Editor’s note: Mission Critical and ASCO Power Technologies collaborated to hold a Technology Roundtable on Power Reliability in the Data Center. The event was held April 2nd at the MGM Grand in Las Vegas, NV. Mission Critical would like to thank Bhavesh Patel of director of Marketing for ASCO for his help organizing this event. Armand Visioli, president of ASCO Power Technologies, introduced the group. Please visit our web site to see Part 1.


2N or Not 2N

Heslin: We’ve discussed Tiering and reliability before, but how does a business know when it needs to start looking at 2N or other high redundancies?

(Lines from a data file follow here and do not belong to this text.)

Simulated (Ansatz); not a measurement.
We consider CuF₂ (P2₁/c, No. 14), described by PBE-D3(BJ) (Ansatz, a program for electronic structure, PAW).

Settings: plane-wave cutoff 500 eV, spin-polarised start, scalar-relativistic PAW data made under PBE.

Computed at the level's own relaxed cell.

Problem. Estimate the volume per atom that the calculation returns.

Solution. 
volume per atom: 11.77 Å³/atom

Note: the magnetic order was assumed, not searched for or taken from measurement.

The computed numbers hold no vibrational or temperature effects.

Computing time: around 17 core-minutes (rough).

Neville:It’s really a business decision as to what risk exposure we have in a particular facility. If we were constructing a blade server farm or any grid computing area, we would question if we really need 2N infrastructure systems in that environment. If we were constructing a main data center, we would probably conclude that we need that reliability. I think it comes down to what Angie (Stoyas) was talking about, risk assessment.

Stoyas: We don’t use Tier I, Tier II, or The Uptime Institute stuff in the Department of Defense. We go by the number of nines, and we ask what you will accept as downtime. How much can you stand, in terms of economic loss and you have to define what that means. That’s 32 seconds in a whole year, for example.


The group focuses in on a key issue.

Heslin:How can we be sure, when we’re going through a process of designing reliability in a data center, that we’re making good value-based judgments?

Emert: Fundamentally, these are all business decisions. Most of the IT guys bring in a piece of equipment and say, “Well this has five nines, or six nines on this equipment. I want my data center infrastructure to match what I’ve got installed in my rack.” And they don’t really appreciate the economics that drive the infrastructure to get to that same level of reliability.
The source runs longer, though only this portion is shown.